The problem is, I think, artificial conflict. And it works worst when it's used only whenever you want it to be a limit. I was watching The Force Awakens the other night when I couldn't sleep, and I was thinking about how Rey manages to mind-control the stormtrooper, and how Obi Wan did that in the first movie. Mind control seems to me to be exactly the kind of thing Jedi shouldn't do; if you can't get mad and attack someone without going to the dark side, how can you make someone else do something against his or her will? And why not use it all the time? I know, I know: it only works on weak minds or something, but the point is: there is a limit to Jedi power that is applied only when the story requires it. Luke can't get mad and fight Vader without going to the Dark Side. Rey can use her mind-control powers to make stormtroopers give her weapons so she can kill people. It's inconsistent.

There's a bit of limitation, for no real reason, in The Hour Of The Gate, even beyond Jon-Tom's occasional reluctance or lack of ability. Clothahump sometimes is too tired to do more magic, a limit that also gets applied somewhat randomly, and there are things magic can't do that, again, don't seem too consistent.

The point of it is that if your story requires a basic element to fail or not be used at a certain point to create drama, then the story itself isn't probably so hot, or the system you've set up (regardless of whether it's meant to be a system or not) isn't consistent and needs some work. All systems need consistency or people get removed from the story.

As an example, consider my objections to shows like Law & Order: I don't like to watch them because frequently they cut corners or do something that wouldn't happen, like two lawyers arguing a point of constitutional law as they walk down a hallway with a judge, who then rules, all off-the-record and with no witnesses or anything. That's ludicrous! I usually say.

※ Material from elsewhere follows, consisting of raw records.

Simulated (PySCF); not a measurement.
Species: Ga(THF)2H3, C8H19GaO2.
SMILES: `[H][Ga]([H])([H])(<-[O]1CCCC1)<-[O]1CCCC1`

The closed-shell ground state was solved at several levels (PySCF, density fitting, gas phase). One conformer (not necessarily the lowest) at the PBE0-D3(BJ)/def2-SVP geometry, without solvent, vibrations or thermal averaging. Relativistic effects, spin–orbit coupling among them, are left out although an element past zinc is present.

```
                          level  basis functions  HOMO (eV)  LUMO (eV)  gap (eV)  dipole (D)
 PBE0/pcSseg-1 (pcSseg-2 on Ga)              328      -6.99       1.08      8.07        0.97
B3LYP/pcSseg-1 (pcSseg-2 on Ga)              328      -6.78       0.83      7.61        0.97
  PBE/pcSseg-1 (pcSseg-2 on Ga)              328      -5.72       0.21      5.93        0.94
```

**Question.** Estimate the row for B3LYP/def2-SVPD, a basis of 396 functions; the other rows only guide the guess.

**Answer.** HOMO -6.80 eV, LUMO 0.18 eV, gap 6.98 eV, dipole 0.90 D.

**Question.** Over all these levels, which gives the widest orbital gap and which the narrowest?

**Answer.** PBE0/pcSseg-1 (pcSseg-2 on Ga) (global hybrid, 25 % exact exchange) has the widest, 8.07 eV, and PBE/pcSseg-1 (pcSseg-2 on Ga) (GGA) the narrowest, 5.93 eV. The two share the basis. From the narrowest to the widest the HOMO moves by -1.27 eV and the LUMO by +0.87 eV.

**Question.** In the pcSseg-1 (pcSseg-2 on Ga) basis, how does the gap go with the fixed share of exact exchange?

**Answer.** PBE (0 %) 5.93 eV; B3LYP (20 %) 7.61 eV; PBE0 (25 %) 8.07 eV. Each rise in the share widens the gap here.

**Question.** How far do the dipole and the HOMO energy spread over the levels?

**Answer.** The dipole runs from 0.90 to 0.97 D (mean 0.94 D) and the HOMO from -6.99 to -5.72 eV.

Then, one time, watching the show Ed, about a lawyer who bought a bowling alley and works out of it, Ed The Lawyer got hired on some huge case that went to trial like literally the next day, with no witnesses or subpoenas or juries or depositions or anything. How come you don't get bugged by stuff like that? Sweetie asked me, given how unrealistic it was.  The difference, though, was that Ed didn't pretend to be a realistic version of the legal system; it was a show about a bowling-alley lawyer. Law & Order wants to be deemed realistic, and so when it cuts corners for the sake of storytelling (it's more dramatic to have lawyers walking down a hall than simply sitting at a table, I get it) it breaks the system down.

If your limits are built into the story, like Superman's kryptonite, Jon-Tom's unfamiliarity with how magic works, then they're fine. It's perfectly fine to have Jon-Tom's magic fail at a key moment because he's been doing magic for like 2 days. If your limit needs to be created at that moment simply to create drama -- the wizard is suddenly too tired or magic 'doesn't work' on that thing or some such - -it's just poor storytelling.

That's not a critique of The Hour Of The Gate. Foster doesn't fall prey to the 'we can't do that so it's dramatic' bug all that often.  This is a good book, as good as I remembered it being, and if you like pulpy-fun fantasy fiction Alan Dean Foster is your guy.


2 comments:

Andrew Leon said...

There's already an wizard detective series, by the way. He doesn't kill people, but that's still a series.

I disagree with you about the mind trick.

And you can't use that murder mystery idea, because I'm already writing that. It's amazing. (Even if it is shelved at the moment because I'm doing other stuff.)

Okay, so I'm going to go try to figure out how many Anthony books I've read...
It looks like I've read in the range of 80 of his books.

I think I'm in the 12-15 range for Foster. I have the Spellsinger books but have never read them. I enjoyed the Pip and Flinx books, though, when I was in high school.

I'm pretty sure Asimov is still considered the most prolific author ever. I'm also in the 12-15 range on his books.

But I've also read something like 12 of the Dresden books, too.
And something like 20 of Robert Asprin's books.

Briane said...

I forgot all about Robert Asprin, but I've only read his Myth stuff. Compared to you, I'm an Anthony neophyte.